The Reality of Industrial Networks

Industrial networks are not datacenter networks. Connectivity drops during shift changes when equipment powers down. VPN tunnels between plant and cloud fail during ISP maintenance windows. Firewall rules change without notice. WiFi coverage in a metal-heavy manufacturing environment is inconsistent.

Any architecture that assumes reliable connectivity will lose data. This is not a theoretical concern - it is a weekly occurrence in most facilities.

Store-and-Forward Architecture

Durable buffering writes every data point to local persistent storage before attempting delivery. If the destination is unreachable, data accumulates locally with configurable retention policies. When connectivity is restored, buffered data replays automatically in the correct order.

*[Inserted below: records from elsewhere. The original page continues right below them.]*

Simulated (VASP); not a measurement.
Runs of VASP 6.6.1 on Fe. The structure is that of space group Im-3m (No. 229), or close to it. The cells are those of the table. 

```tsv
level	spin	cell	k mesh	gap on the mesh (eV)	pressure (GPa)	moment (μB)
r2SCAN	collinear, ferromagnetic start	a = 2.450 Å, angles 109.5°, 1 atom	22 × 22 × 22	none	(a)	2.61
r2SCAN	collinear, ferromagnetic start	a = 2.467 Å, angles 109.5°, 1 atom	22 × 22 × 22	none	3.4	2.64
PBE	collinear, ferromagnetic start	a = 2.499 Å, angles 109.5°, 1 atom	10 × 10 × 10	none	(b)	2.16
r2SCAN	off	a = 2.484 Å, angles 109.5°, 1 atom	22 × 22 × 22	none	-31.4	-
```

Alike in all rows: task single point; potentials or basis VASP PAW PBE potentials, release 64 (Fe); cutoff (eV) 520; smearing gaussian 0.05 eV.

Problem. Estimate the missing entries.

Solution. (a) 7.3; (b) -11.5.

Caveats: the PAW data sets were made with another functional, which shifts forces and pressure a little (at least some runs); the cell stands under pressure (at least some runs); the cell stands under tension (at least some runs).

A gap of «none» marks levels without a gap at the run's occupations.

This is not an optional feature. It is the minimum requirement for production industrial data systems. Without it, every network event creates a gap in historical data that cannot be recovered.

Ordered Replay

Replay must preserve the original ordering and timestamps. Destinations receive a complete, ordered history - not just current state. This matters for:

  • Historical analysis that depends on temporal sequences
  • ML training pipelines that require complete datasets
  • Compliance requirements that mandate data completeness
  • Process correlation that spans network outage windows

The data plane must guarantee: no data loss, ordered delivery, and complete replay. Anything less is not production-ready.